Thursday, August 16, 2007

Net neutrality - who controls what you see?

A version of this piece was published in Marketing in 2007


For over a year now, the argument over net neutrality has raged in the US.  Now it looks like the BBC’s iPlayer is set to ignite the same debate over here.  BT, Carphone Warehouse and Tiscali have reportedly held informal discussions about the impact of TV being carried over the internet, and the fact that the ISPs bear the cost of providing sufficient capacity.  So what is net neutrality, and why is the BBC upsetting the apple cart?

Internet Protocol (IP) governs how files are transferred around the internet.  Whether it’s an email, a picture of your auntie or an illegal copy of Pirates of the Caribbean, it’s all the same to IP, which shunts the bits and bytes that make up the file around the internet until you receive them.  IP doesn’t discriminate between these files, and treats them with equal priority.

This was fine when IP was created, and files were mostly pretty small.  But a video file can be thousands of times larger than an email, and it’s much more time-critical.

If an email is delayed by half a second, you won’t notice.  But if you’re watching video live as comes down the line (what web people call streaming), you’ll lose patience rapidly if it judders and halts all the time as the file struggles to get through to you quickly enough. 

So ISPs in the US started to push to be able to discriminate between the types of content they carry.  Prioritising video, they argue, will allow them to provide a better quality of service to all users, by delivering urgent packets faster.

ISPs provide us with our connection to the internet, buying bandwidth and dividing it up amongst their users.  Bandwidth is the biggest cost on their business, and the rise in online video is giving them a massive headache – according to Cisco, American Video sites alone are responsible for as much traffic in one month as the entire web in 2000.

But net neutrality advocates argue this is the thin end of the wedge.  Allow discrimination, they say, and you open the door for differential charging, and for the selective blocking of services that might compete with the ISP’s other business.

This has happened in the US, where one local ISP and telco blocked internet phone calls before being hauled up by the FCC.

But ISPs have gone further.  Bandwidth-hungry content like video should be made to pay for carriage, they say.  TV companies pay for carriage on cable, so why not on the internet? 

There’s no doubt the ISPs are faced with a problem.  Consumer prices for broadband have been falling consistently over the past few years, as demand for bandwidth has soared.  ISPs have to balance their investment in infrastructure against the revenue they can generate, and IPTV is throwing all their sums.

But there’s a fundamental difference between the cable TV and ISP business.  The customer proposition of cable is packages of TV channels – whilst that of ISPs is more simple; access. 

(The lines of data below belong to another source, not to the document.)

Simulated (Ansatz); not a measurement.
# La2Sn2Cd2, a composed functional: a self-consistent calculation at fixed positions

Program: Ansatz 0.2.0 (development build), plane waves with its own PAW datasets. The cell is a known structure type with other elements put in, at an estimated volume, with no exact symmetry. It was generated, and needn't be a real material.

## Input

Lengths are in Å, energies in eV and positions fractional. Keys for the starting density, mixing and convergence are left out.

Although the early days of the internet market started with ISPs selling exclusive content to consumers, those so-called ‘walled garden’ packages (AOL, MSN etc) declined in popularity and have all but been abandoned as content and access businesses have diverged.

So consumers want to pay their ISP for access, and to be able to make their own choices about what content they see.  Just as consumers rejected the walled garden for web content, they’re likely to reject it for TV too – if you want to watch ‘the Sopranos’, you don’t want to experience a slow and jerky picture just because HBO haven’t got a carriage agreement with your ISP.

The problem is that ISP companies aren’t just worried about bandwidth.  Both BT and Tiscali have also got TV businesses - they’re in competition with all those other content owners on the internet, and they’d like to retain their position as gatekeeper, controlling access for consumers. 

So the fight around net neutrality isn’t just about ensuring that TV can be delivered effectively over the internet.  It’s about who controls what you see.